An accident waiting to happen. An industrial worker using a cell phone in a warehouse.

Understanding behavioural safety hazards

Your businesses health and safety procedures are the driving force behind reducing risks within your business’s day to day tasks, but behavioural safety hazards are something that you should be aware of and reinforcing with your workforce.

Behavioural safety hazards can be caused by new rules or precautions that workers feel are unnecessary and therefore do not feel the need to carry out, or because a workforce or organisation become careless with their safety procedures and culture.

Causes of behavioural safety risks 

Woman on a ladder reaching for a box out of reach

Normally behavioural risks are caused by habits or the unwillingness to adapt to an updated system or procedure, for example, someone who has worked with certain machinery for 10 or more years without accident may not see the benefit of using the latest technology to protect themselves and are in a habit built up over those 10 years to carry out the task in a certain manner.

This doesn’t usually mean the worker is purposely being disobedient but more likely there is stubbornness or ignorance to change.

“I’ve never had issues doing it this way so why do I need to change?”

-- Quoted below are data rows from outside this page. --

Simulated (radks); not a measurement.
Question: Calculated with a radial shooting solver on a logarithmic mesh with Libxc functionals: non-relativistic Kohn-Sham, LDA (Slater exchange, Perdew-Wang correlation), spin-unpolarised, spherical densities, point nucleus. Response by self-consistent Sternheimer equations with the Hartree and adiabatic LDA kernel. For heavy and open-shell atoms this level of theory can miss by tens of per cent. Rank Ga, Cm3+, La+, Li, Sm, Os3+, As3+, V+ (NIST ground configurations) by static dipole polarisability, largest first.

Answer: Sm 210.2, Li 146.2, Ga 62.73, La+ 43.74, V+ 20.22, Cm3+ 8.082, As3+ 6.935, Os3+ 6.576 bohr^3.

Something along the lines of the above statement is often true when you’re looking to change a policy or introduce new steps in your health and safety procedure. These habitual procedures are even more difficult to introduce when the task one is carrying out becomes either more difficult or longer to complete due to the changes. For example, someone who has previously not been required to wear gloves is now asked to wear protective gloves, but they impede his ability to complete the task due to the bigger size and lack of movement.

When implementing a change in equipment or procedures you should make sure you sell it to your workforce. Most of the updated equipment’s marketing will be around the benefits of it, how it works and what risks it will reduce and/or stop. This should be relayed to those who will be required to use it going forward so they can see why you’re making the changes.

An accident waiting to happen. An industrial worker using a cell phone in a warehouse.

Changing the behavioural habits

Managing behavioural risks are a challenge that all businesses face and changing existing procedures can be extremely difficult.

Often these behaviours become habits and they can be extremely difficult to change, but here are a few steps your business can take to reduce bad habits creeping into the workplace.

Take a no-tolerance stand

The easiest and arguably the most effective way to stop behavioural risks from entering your workplace is to make sure you have a no-tolerance stance on your health & safety procedures. This simply means that all of your workforce are aware that if they’re found to be breaking rules or taking shortcuts they will be removed from the environment. This not only will help you to weed out anyone who might be starting to set a more relaxed culture, but it also reinforces to other employees that the matter is serious.

Sell the change to your staff

As mentioned previously, make sure your staff are aware of the reasons behind the changes in procedure or equipment. Make sure they’re aware of why you’re implementing the changes and are aware of the risks that come with not following the rules. This can often be done by using examples of instances where accidents have happened or showing them some worst-case scenarios of what has happened within other businesses. Also highlighted that the changes are being made for not just the safety of them individually but also their colleagues.

Often people are more willing to change if they know that it’s more than just themselves being put at risk, the thought of causing injury to a colleague is often more powerful than injuring themselves.

Create a safety-first culture

Creating a culture within your workplace will take time but once the culture is in place you will find it’s much easier to manage changes in the long term. Often people will push the boundaries with what they can get away with and if they know the repercussions of their actions is nothing more than a stern word, then they’re far more likely to push those boundaries.

Taking a no tolerance stamp on health & safety will help to reduce people pushing those boundaries and if you can get employees to buy into the changes with your sales pitch then what you can create is a self-regulating workforce who will report or at least have words with those that are dropping their safety standards. Once this culture has been created your task becomes much easier, the safety standards are now being pushed from within teams and not from a head at the top of the business.

A step-by-step guide to improving behavioural safety:

Group training on behavioural safety

  • Review your current processes and/or equipment and decide on the areas you want to improve. Consider using previous accident, incident and near-miss reports to help you identify areas of improvement.
  • Once you’ve reviewed your procedures, select 1 or 2 key areas that can be improved. A complete overhaul of all procedures will be tougher for employees to follow and digest.
  • Begin developing your communication strategy. How are you going to present the changes to your employees? Can you use examples from your business?
  • Implement your changes with a few initiatives such as:
  1. Colleague observation studies
  2. Regular inspects from senior management
  3. Regular bite-sized training or refresher classes
  4. Reward those who excel with positive feedback and reinforcement
  5. Include behavioural risks within your risk assessments
  • Monitor the changes and make improvements and changes where necessary. Be open with your employees and ask for their feedback.